Father José María Calderón (left) is Spain's national director of the Pontifical Missions Society. Serafín Suárez (right) is a missionary in Zimbabwe./ Credit: PMS Spain

The Spanish section of the Pontifical Missions Societies (PMS Spain) has presented its annual report for the year 2023, which shows that the Catholic Church in the increasingly secularized country still maintains a prominent place in the Church’s global evangelization efforts. 

The report reveals that in 2023 Spain fielded more than 6,000 active missionaries in 1,123 mission territories spread across 139 countries. By the numbers, Peru, Venezuela, and Italy have the largest number of Spanish missionaries. Of the total, 53% are women with an average age of 75. 

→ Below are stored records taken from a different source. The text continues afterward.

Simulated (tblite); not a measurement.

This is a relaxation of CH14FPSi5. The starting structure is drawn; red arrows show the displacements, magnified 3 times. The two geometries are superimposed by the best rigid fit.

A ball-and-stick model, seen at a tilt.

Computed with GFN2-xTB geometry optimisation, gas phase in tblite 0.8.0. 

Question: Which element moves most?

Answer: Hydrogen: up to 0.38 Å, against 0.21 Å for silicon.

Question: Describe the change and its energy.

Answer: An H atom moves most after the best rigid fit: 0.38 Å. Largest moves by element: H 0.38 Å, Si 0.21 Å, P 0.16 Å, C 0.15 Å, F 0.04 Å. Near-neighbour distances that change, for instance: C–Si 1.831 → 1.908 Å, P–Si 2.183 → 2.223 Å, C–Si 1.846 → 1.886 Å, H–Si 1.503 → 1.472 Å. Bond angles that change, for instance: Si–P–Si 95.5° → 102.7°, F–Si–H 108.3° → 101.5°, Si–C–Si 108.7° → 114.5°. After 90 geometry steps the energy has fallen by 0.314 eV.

In addition to prelates, priests, and religious, 643 Spanish laypeople participate in this evangelization effort. Together, they belong to nearly 400 ecclesial institutions, from dioceses to religious institutes and congregations, or associations of the faithful.

Moreover, the report reveals that following the United States, the Church in Spain continues to provide the most financial support to the overall Pontifical Missions effort, ascending to nearly 17 million euros (about $18.2 million). In 2023, PMS Spain distributed more than 13 million euros (almost $14 million) to nearly 900 missionary projects. 

The national director of PMS Spain, Father José María Calderón, explained the importance of “making all Christians aware of the fact that evangelization is not only the task of missionaries but of all the baptized.” To do so, in 2023 PMS Spain held more than 80 conferences and roundtables along with dozens of missionary exhibitions, contests, music festivals, and diocesan meetings.

Serafín Suárez, missionary of the Spanish Institute of Foreign Missions who has been evangelizing in the Diocese of Hwange, Zimbabwe, for 30 years, expressed his desire to humanize and put faces and names to all the numbers contained in the report.

Suárez conjured the image of “a tapestry in which colors, landscapes, and people appear that everyone praises for their beauty: Turn the tapestry over. And we are going to find that there are only ropes and knots,” he pointed out. “Missions are that. What appears is the beautiful tapestry, but it would be impossible if the knots and ropes were not behind it.”

“Missionaries are the fruit of those ropes and those knots,” Suárez continued. “We are bearers and spokespersons for what we have behind us,” which is many people who “without going outside, live and help the mission.”

Suárez said the missions are characterized by two hands. In one hand is “the bread of the Word” because that is the commission the missionaries have received: “Try to transform the world in which you live from the word of Jesus.”

This becomes difficult, he pointed out, when most missions are carried out in disadvantaged countries, making it necessary to extend another hand “with another bread, our daily bread.” Both, he added, “are complementary.”